It is notable that the values ascertained for the impervious built-up area over the years are almost identical. This indicates that the old ascertainment methods yielded values that were quite good on the average, since the surveys of 2005 and 2011 using the ALK can be considered very precise.
For the non-built-up impervious areas, the picture is somewhat different. Here, the values ascertained for 2005 decreased by 2.8 percentage points compared with 2001, and increased by 0.9% between 2005 in 2011. The decrease between 2001 and 2005 may on the one hand be due to the fact that on the old maps, some green and open-space categories (e.g. Forest and Farmland) were assigned estimated values for their non-built-up impervious portions, values which we today recognize as having been too high. Since these areas constitute a major share of the municipal area, the degree of impervious coverage was overestimated for the non-built-up impervious areas overall. On the other hand, due to the problems mentioned above regarding the interpretation of the satellite data, the non-built-up impervious areas were more likely to be underestimated under the new method. These assumptions are rather more plausible than the
supposition that any reduction in impervious areas actually took place in the municipal area.

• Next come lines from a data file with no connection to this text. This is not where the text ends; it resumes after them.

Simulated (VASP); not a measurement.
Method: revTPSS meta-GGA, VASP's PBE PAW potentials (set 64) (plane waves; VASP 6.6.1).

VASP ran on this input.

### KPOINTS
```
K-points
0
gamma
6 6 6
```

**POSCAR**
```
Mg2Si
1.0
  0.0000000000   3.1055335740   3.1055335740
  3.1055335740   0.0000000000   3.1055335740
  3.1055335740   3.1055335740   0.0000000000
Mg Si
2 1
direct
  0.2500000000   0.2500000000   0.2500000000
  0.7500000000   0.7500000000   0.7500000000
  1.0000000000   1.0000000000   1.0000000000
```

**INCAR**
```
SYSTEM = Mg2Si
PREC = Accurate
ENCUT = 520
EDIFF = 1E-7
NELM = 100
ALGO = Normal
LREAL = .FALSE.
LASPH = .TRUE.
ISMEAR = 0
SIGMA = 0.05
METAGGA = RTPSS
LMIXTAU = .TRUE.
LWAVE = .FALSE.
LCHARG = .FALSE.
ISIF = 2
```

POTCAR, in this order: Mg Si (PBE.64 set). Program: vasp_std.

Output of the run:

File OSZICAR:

With regard to the ascertainment of impervious roadways, the roughly estimated values available in 1990 could not be replaced by values from the Road-Building Authority until 1997. These were used for the evaluations in 2001. For the impervious coverage mapping projects in in 2005 and 2011, degrees of impervious coverage for streets, recorded by borough based on 2006 data, were obtained for the entire city (Gerstenberg & Goedecke 2011). A slight increase in the degree of impervious coverage attributable to the streets category and caused by road-building measures, primarily in East Berlin, certainly seems plausible.
The multiple use of the new procedure in 2011 also permits a comparison with the impervious coverage at block level. Figure 8 maps the changes between 2005 in 2011. Blocks with changes of greater than 10 % of the degree of impervious coverage are shown. However, in the overall accounting of the impervious coverage in the total area and at the level of sector types, smaller changes have also been incorporated.
Investigations during the development of the procedure showed that the ascertainment of the built-up impervious surface was very precise (cf. Validation 2007). For the ascertainment of the non-built-up impervious areas, the precision is not as good. This is due to the following reason:
- Due to the correction of ISU sector types in 2010, pseudo-changes occurred in 718 blocks.
- In the SPOT5 satellite image scene of 2005, there were much larger shaded areas than in 2011. These were classified specific to the surroundings. In the comparison, different impervious coverage values could even occur when using the same evaluation methods.
- For 244 block sectors, the block geometries was changed considerably between 2005 in 2010, causing pseudo-changes to appear in the impervious coverage map.
- For 37 block sectors, there were no SPOT5 satellite image scenes available in 2005. These sectors were entered into the comparison for 2005 as 0 % impervious. However, since most of them involved forest areas east of Müggel Lake, the error here must be considered minimal.
For these reasons, only blocks with changes in overall impervious coverage of greater than 10 % are shown in the map of impervious coverage changes between 2005 in 2011.